Updated August 12, 2015 at 10:09 a.m.


Dear Athena,

I feel like the guy I'm dating and I don't have any sexual chemistry. But in every other way I have ever wanted, he's perfect. We haven't been together long, and at first I thought we just had to get to know each other better, but now I feel lost. In the beginning all was good, but things have shifted to boring. Every time we have sex, we end up talking about how it's not working, and we just get more uncomfortable and weird. And then there is no sexual chemistry at all. I don't know what to do. Can you give me some advice on how to make the chemistry happen?

Ms. Chemical Malfunction

Dear Ms. CM,

I'm not sure you're going to like everything I have to say about this, but here goes. Chemistry is a magical, intangible vibe between two people, and it doesn't always make sense. You can't order it online or conjure a magic spell to bring it forth. It's either there or it isn't. Still, there are things you can try to light that spark and develop a sexual bond.

First, stop thinking so much. It sounds like you two are doing a lot of talking, analyzing and explaining between the sheets. Knock it off. Good sex isn't a discussion. Rather, you need to have a physical conversation. Once you start talking about sex, it loses its luster and excitement. Try communicating just with your body and see what happens. Get out of your head and into the bed. Let that rhyme be your bedroom mantra.

More PDA! Touch his hand while he's ordering dinner at a restaurant. Pull him into an alley and plant a big kiss. Make out in the back of a cab. Hold hands walking down the street. Find excuses to touch him, and show him affection in public that will give him ideas for later, when you're alone.

Also, keep things fresh. Sometimes chemistry dwindles because we stop trying new things. Are there fantasies you haven't shared? Surprise him with some sexy lingerie or bedroom toy. If your budget allows it, book a night in a swanky hotel. Try role-playing. Send him love notes or suggestive texts. Get some inspiration from the Kama Sutra or a provocative adult film. Just try something new. You never know what might unlock his — or your own — doorway to sexual connection.

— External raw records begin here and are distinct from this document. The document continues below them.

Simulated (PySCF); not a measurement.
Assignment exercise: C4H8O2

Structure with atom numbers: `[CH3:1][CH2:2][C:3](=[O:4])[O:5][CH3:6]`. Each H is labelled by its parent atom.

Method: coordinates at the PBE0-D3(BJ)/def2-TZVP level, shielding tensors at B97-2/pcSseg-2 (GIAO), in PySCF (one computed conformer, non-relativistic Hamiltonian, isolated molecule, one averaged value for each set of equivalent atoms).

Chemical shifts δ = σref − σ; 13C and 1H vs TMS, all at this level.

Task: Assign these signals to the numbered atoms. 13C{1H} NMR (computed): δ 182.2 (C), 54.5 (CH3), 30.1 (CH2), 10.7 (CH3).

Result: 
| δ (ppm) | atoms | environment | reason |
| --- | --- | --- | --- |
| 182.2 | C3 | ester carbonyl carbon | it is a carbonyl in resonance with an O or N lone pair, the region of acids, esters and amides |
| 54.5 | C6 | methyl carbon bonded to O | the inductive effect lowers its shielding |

And now for the caveat: While any or all of these suggestions might prove fun and rewarding, to you they might feel like too much work to get frisky. That will certainly be the case if the effort is coming from you alone and he doesn't respond in the way you want. Maybe your man would be a better friend than lover.

But you won't know for sure unless you try. If you give romance your all and still feel unsatisfied, move on. At least you'll gain a better understanding of what you want and need in a partner. All that "work" won't be in vain.